High Availability: A Revenue Engine for Your Business
Date Posted: November 01, 2010 12:00 AM

In today's competitive business world, companies are open 24 hours a day, seven days a week and increasingly rely on technology to conduct business and to help sustain profits. As business dependence on technology increases, so too does the cost of downtime. With technology linked so tightly to business process, and costs of outages escalating, enterprises today are demanding shorter downtime and quick recovery for critical applications. Information is a company's strongest corporate asset, and business success is tied directly to continuous and reliable access to that information. E-business and ERP systems are simple examples in which any significant outage will directly affect an enterprise's operations and revenue and, worse, possibly cause its very demise.

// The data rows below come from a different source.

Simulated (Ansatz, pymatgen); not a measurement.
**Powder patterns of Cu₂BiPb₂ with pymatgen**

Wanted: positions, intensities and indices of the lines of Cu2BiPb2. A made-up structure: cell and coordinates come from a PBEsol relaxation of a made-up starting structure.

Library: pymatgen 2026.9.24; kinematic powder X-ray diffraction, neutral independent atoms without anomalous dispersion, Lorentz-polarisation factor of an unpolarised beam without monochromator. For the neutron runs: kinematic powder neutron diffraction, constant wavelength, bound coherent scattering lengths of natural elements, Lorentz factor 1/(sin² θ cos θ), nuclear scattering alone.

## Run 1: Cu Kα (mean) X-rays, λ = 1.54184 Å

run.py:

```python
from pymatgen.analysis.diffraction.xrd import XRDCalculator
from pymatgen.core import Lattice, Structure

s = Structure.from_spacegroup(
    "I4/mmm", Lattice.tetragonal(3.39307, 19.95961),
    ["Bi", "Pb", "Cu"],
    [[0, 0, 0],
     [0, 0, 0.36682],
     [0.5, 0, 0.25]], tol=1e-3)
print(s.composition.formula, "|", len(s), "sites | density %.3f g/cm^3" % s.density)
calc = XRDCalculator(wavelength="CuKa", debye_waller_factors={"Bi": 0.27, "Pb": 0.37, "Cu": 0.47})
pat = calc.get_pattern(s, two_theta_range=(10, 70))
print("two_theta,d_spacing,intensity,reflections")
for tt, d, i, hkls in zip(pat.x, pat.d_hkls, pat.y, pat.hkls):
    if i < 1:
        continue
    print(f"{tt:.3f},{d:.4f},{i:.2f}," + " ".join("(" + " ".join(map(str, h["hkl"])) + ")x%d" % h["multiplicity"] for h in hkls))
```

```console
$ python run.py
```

Implementing a high availability (HA) solution can protect your business from costly downtime, but did you know that HA can drive business value as well? Yes, I did say "business value." So, you ask yourself, "How can a disaster recovery solution drive business value?" It's all about thinking outside the box.

HA Methodology

Infrastructure technology can be either part of the solution or part of the problem for your business. Although IT is typically viewed as a cost of running the business, it can be part of the revenue engine for your corporation as well. High availability is a misunderstood methodology because it traditionally has not been designed to contribute to daily business profitability. The consequences of downtime are real, but how can companies know whether the HA choices they're making are financially sound? The conversation of high availability has always been eliminated from corporate IT budgets because of a legacy perception. "It is far too complicated, too rich for our organization, and it is way too much disaster recovery." The benefits of HA solutions have been wrongfully labeled.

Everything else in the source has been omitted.